The Petroleum Product Retail Outlet Owners Association of Nigeria (PETROAN) has said its members across the country are losing over N10 billion following the slash on fuel pump price by the Federal Government.
Speaking with journalists, the President, PETROAN, Prince Billy Harry, who is also the National Vice President, Nigeria Chamber of Commerce, Industry, Mines and Agriculture (NACCIMA), said in Rivers alone, the marketers were losing about N300 million as a result of the sudden change.
The Federal Government last week announced the reduction of fuel pump price from N145 per litre to N125 per litre.
Given the breakdown, Harry said: “As at the time government made this announcement, many of us just bought new product at the old price. For instance, we bought this product at N133.28k per litre and to be sold at N145 litre. But now government said we should sell at N125 per litre. We are losing about N20 on each litre.

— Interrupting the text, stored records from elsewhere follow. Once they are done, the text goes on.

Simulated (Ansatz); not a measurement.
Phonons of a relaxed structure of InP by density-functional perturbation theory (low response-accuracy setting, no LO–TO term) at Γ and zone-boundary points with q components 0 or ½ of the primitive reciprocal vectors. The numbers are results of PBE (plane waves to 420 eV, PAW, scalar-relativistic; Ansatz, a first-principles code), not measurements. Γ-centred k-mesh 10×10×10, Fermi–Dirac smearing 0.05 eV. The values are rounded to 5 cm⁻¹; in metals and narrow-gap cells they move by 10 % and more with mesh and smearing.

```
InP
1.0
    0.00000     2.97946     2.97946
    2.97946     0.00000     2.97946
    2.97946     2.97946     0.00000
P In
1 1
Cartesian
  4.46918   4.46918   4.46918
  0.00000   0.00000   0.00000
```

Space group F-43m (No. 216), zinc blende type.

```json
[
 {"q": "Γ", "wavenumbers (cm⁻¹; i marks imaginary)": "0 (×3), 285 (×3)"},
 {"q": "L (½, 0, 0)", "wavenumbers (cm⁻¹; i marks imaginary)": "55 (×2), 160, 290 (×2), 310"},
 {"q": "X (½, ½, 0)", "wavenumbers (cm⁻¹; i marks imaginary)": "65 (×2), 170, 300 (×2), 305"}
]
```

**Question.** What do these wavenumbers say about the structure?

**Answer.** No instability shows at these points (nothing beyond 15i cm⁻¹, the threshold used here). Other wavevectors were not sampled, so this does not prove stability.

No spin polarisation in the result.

“Now in Rivers alone, the statistics we have at the moment says that about 15 million litres have been bought at the old rate. Now when you multiply that by N20 loss, that gives us about N300 million loss. Now, marketers across the country are buying nothing less than 500million litres at a go. So you can imagine how much we will lose with this sudden change.”
Harry called on the Federal Government to come up with palliative measures to support its members, who may incur losses due to the sudden reduction in fuel pump price.
He said the union found it necessary to make the request in view of the fact that 95 per cent of its members, who have old stocks of the commodity, would incur a huge loss following the reduction of the fuel pump price.
“Even though we are happy with the new development and the Federal Government should be commended for the gesture, but the government should consider the fact that many of our members with old stocks will incur a huge loss,” he noted.
According to him, the palliative measures would go a along way in reducing the loss the marketers will incur since most of them have the old stocks, which were supposed to be disposed at the N145 per litre in order to recover their money.